The three leading presidential candidates have brought experts and veterans on foreign and security affairs into their camps. They pledge that they can solve various pending problems as well as sticky issues rooted in the past with North Korea, China and Japan. But Korean history and world history shows that if the leader of a government is not equipped with a strategic mind backed by historical understanding, he or she cannot defend and advocate for the country on the intensely competitive world stage or raise the national dignity in a broader and more aggressive sense.

Historian and Yale University professor Paul Kennedy’s citation of the strategic diplomatic skills and statesmanship of Otto von Bismarck during an interview with the JoongAng Ilbo last month could provide some meaningful guidance to our aspiring presidential candidates.

When Bismarck came to power as Minister President of Prussia in 1862, what is now Germany was comprised of numerous states loosely aligned under the Confederation of the Rhine, the Austrian Empire and the Kingdom of Prussia. It was a messy mixture of kingdoms, principalities and free cities. At the time, Europe was under a postwar peace settlement among roughly equal powers - France, Great Britain, Russia, Austria and Prussia - crafted in 1814 in Vienna by the coalition that battled and defeated Napoleon’s French Empire. Bismarck broke the mythical arrangement and balance of power to wage strategic wars with Denmark, Austria and France to weld German states into a powerful united nation and dominant leader on the continent.

In invading Denmark in 1864, Prussia teamed up with Austria to strike Schleswig and Holstein and respectively claimed the territories. At the same time, Bismarck prepared for battle with Austria. He employed the power of diplomacy as much as military means in his wars. In the following year, he won a pact with France under which the latter vowed to maintain neutrality in the Austro-Prussian War. Napoleon III, convinced of Prussia’s defeat over Austria, encouraged the war.

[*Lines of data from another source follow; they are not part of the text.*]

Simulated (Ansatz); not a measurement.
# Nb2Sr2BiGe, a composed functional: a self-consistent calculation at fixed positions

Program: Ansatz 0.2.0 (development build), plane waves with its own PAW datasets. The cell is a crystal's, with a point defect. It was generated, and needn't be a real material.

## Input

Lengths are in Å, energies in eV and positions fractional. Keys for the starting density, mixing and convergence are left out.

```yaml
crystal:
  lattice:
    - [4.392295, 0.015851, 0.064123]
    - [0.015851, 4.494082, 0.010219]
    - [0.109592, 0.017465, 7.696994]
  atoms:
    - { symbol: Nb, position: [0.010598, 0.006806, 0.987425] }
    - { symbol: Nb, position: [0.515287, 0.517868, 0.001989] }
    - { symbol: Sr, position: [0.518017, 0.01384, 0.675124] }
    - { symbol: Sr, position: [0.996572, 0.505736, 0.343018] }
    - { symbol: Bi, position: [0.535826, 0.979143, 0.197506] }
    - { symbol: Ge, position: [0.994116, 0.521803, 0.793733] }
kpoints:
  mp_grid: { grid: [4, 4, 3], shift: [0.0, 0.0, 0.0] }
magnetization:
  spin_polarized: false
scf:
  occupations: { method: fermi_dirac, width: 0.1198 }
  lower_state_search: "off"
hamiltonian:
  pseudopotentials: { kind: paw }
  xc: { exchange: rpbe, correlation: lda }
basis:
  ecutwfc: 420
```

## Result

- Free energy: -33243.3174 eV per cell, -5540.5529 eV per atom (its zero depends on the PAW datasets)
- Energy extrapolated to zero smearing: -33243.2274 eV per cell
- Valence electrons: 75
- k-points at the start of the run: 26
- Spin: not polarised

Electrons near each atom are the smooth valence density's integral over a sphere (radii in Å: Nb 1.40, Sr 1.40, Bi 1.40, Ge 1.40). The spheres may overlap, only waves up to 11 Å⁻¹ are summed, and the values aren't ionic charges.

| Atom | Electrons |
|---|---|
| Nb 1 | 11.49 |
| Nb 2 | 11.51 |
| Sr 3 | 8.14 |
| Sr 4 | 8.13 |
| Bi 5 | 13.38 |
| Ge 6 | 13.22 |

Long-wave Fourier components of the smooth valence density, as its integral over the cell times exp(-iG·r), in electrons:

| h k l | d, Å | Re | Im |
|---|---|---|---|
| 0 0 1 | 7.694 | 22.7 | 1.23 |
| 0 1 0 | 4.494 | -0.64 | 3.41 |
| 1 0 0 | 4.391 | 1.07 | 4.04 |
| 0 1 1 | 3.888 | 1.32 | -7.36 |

In 1866, Prussia struck Austria and in just three weeks claimed Holstein and decisively defeated Austria in the battle of Koniggratz. Austria was no match for troops and forces that cleverly and quickly moved ahead by railroad under the command of war genius Helmuth von Moltke. Moltke and other generals wanted to march right into Vienna to crush and occupy Austria. But the Iron Chancellor said no. He refused to destroy and humiliate a state that could be its useful ally in the future.